It could be argued that pure white (4000K) light is superior due to improved color rendition. But in reality, yellowish light (around 3200K) is probably the safest for night driving. Why?
First off, bluish light scatters in fog or poor weather and blue light has a very distracting effect to the human eye. Try to focus on a blue light at night and you'll realize that it's both difficult and uncomfortable. There's a reason why fog lamps on some vehicles is tinted yellow.
Second, any halogen bulb that tries to mimic a "xenon" headlamp has a color filter on the glass. This filter simply removes the yellowish part of the light output, which means fewer actual lumens are making it onto the road. Hence, it's providing an illusion of better visibility while actually providing less.

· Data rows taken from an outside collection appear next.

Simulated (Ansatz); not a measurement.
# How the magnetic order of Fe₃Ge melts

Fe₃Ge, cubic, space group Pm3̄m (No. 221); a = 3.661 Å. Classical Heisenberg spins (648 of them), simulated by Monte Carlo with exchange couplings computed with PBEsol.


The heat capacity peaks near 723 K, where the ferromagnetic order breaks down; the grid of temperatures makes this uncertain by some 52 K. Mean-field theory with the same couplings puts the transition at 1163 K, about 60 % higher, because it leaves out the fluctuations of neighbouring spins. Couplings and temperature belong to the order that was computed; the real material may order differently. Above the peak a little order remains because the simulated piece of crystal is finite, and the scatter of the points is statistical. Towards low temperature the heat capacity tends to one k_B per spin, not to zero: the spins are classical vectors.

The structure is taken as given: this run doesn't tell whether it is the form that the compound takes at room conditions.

If you look up bulb specifications you'll find this to be the case. Bulbs with maximum output (most lumens) are unfiltered. These filaments are driven harder than regular bulbs so they produce more light with the same wattage. A byproduct is that they also burn hotter and have a slightly higher color temperature than normal bulbs (3500K). The consequence is a much shorter bulb life.
Tinted bulbs, such as Sylvania Silverstars, drive their filaments very hard to produce legal amounts of light. Their lumen output is the same as a cheap, standard bulb but with ridiculously short operating life (I think a 9005 bulb is rated at 50 hours!). I bet most of the tinted bulbs on eBay or whatever don't even put out the legally minimum amount.